The Markup relied on the judgments of outside organizations that monitor hate groups to identify Holocaust denial groups. And while some pages were explicit—like the “Holohoax tales”—others were more subtle and shied away from explicitly mentioning the Holocaust.

For example, the Institute for Historical Review (IHR) has a Facebook page with more than 1,300 followers, despite being identified by the Southern Poverty Law Center (SPLC) as “a pseudo-academic organization that claims to seek ‘truth and accuracy in history,’ but whose real purpose is to promote Holocaust denial and defend Nazism.”

The group also has a Twitter account, despite that company’s similar ban on Holocaust denial.

Twitter spokesperson Ian Plunkett told The Markup that the account is “not currently in violation of our policies.”

Recent posts on the group’s Facebook page include a link to an episode of the Institute for Historical Review’s podcast attacking the post-WWII Nuremberg trials for being unfair to the German officials who were found guilty of committing war crimes. The host of that podcast, Mark Weber, is described by the SPLC as having “probably done more than any other American to popularize denial of the World War II Holocaust of European Jews.”

Another post links to an article listing Jewish donors who gave the largest amount during the 2020 U.S. election cycle. And another consisted of a link to a Guardian article about how most young people in the U.K. were unaware of many specifics of the Holocaust, adding a string of astonished-face emoji. Comments on the post attacked Jewish people for supposedly trying to assert “victimhood” as a result of the Nazi regime’s genocidal ambitions.

“Holocaust denial, whether on Facebook or elsewhere, is most effective when the deniers mix enough factual material into their arguments to confuse readers (including content moderators) or obfuscate their core beliefs,” said Jonathan Greenblatt, CEO of the Anti-Defamation League (ADL). “Others have become adept at communicating with codewords to avoid detection by content moderators. This underscores the importance of high-quality training for both human moderators and detection algorithms.”

In a box on the side of the IHR page, Facebook has suggestions for other “related pages” that users might find interesting. Facebook routinely recommends groups—but in this case, the algorithmically derived suggestions potentially serve as a direct vector for radicalization.

Facebook, for instance, points visitors to IHR’s page to another Facebook group, called CODOH Revisionist Forum, short for Committee for Open Debate on the Holocast. In a 2010 report, the Anti-Defamation League said that group’s mission was “to disseminate Holocaust denial to students on college campuses.”

Visitors to the CODOH page would find a link to a blog entry titled “Holohoax Tales” on the organization’s website. And Facebook users may also encounter additional recommendations for pages to visit on the platform, including Castle Hill Publishers, which the SPLC lists as another active Holocaust denial group and which has deep ties to CODOH. From there, Facebook recommended a fan page for Ernst Zündel, a neo-Nazi who died in 2017 who was notable both for his Holocaust denial and his authorship of a book titled “The Hitler We Loved and Why.” From the Zündel page, Facebook recommended a group named after the white nationalist “white genocide” conspiracy theory, which charges that a shadowy cabal of Jews is actively working to destroy the White race by encouraging race-mixing.

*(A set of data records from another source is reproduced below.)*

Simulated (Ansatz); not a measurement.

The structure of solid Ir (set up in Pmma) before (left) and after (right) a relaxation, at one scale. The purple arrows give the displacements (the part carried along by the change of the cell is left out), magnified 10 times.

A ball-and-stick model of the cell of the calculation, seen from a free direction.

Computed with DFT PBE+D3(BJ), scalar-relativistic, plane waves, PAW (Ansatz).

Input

And the chain of recommended pages continues, leading users further and further into a web of discriminatory content. While many of these pages in this algorithmically created network focus on anti-Semitism, some of the recommended pages promote hate against other groups, like African Americans.

Page recommendations on Facebook do vary from user to user, but these related-page recommendations appeared both when The Markup visited them directly while logged into a reporter’s personal account and when the page was captured through a direct, not-logged-in visit by the third-party web archiving tool Archive.Today.

“Unfortunately, Holocaust denial has been a serious problem that ADL has been flagging for Facebook for more than a decade,” Greenblatt said, while also noting that Facebook has removed some anti-Semitic pages after announcing the ban. “The good news is that they are finally taking action, but clearly much more needs to be done to effectively identify and remove this form of blatant antisemitism on their platform.”

Facebook initially resisted banning Holocaust-denying content

In a 2018 interview, Facebook founder Mark Zuckerberg told Recode that, while he didn’t agree with those saying the Holocaust never happened, he didn’t feel it was his company’s job to remove that content from his platform.

“I find that deeply offensive. But at the end of the day, I don’t believe that our platform should take that down because I think there are things that different people get wrong,” Zuckerberg said.

Facebook’s stated reason for the policy change stemmed from concerns about how public ignorance about the Holocaust related to the prevalence of anti-Semitism.

“Institutions focused on Holocaust research and remembrance, such as Yad Vashem, have noted that Holocaust education is also a key component in combatting anti-Semitism,” Bickert wrote at the time.

The post also noted that, beginning later this year, Facebook will start directing users to factual information about the Holocaust when they search for terms related to the event or terms associated with Holocaust denial. Those information boxes have yet to appear on any of the Holocaust denial pages The Markup identified in this story.